I have been making some changes to my domestic network of late which I will write about later. However, one of the main changes has been an upgrade from 10/100 switches to gigabit – mainly to improve throughput between my central filestore and desktop machines. For cosmetic reasons (and to keep my wife happy) I try to avoid having cat 5 cables strung around the place and most of them are hidden behind bookcases, furniture or soft furnishings. Lengthier cabling between my study (which houses the routers) and other rooms is catered for either by wifi or by ethernet over powerline. Both of these, of course, run at much lower speeds than even my existing 10/100 cabling so they remained unchanged.

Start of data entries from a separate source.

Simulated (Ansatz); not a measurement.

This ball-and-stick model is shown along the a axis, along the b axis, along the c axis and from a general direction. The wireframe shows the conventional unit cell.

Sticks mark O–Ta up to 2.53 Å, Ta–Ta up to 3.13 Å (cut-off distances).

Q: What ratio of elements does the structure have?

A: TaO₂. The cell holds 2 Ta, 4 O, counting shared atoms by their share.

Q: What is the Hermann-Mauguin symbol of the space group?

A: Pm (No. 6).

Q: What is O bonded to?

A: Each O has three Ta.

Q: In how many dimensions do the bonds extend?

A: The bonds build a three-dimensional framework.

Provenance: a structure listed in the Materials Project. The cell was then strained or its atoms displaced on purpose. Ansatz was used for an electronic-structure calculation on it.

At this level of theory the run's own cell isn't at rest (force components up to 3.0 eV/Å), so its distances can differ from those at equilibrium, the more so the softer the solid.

However, my main machines are all housed in the one room (my study) and it was here that I wanted to improve file transfer speeds. I was therefore more than a little disappointed (and puzzled) to find that replacing my old 10/100 Mbps Netgear 8 port switch with a TP-Link Gigabit switch made no difference whatsoever. At first I was inclined to blame myself for buying a TP-Link device when I had previously had a poor experience with their products, but realistically I could not believe that performance should be that bad. The best connection speed I saw in a straight file transfer over FTP between my new file server and my desktop was 9 MB/s. Now a gigabit switch has a theoretical throughput of 125 MB/sec – call it 95-100 MB/sec after allowing for overheads and transmission inefficiencies. But 9 MB/s? Hell that is way too low and looks more like the rate I would expect to see on a 100 Mbps connection.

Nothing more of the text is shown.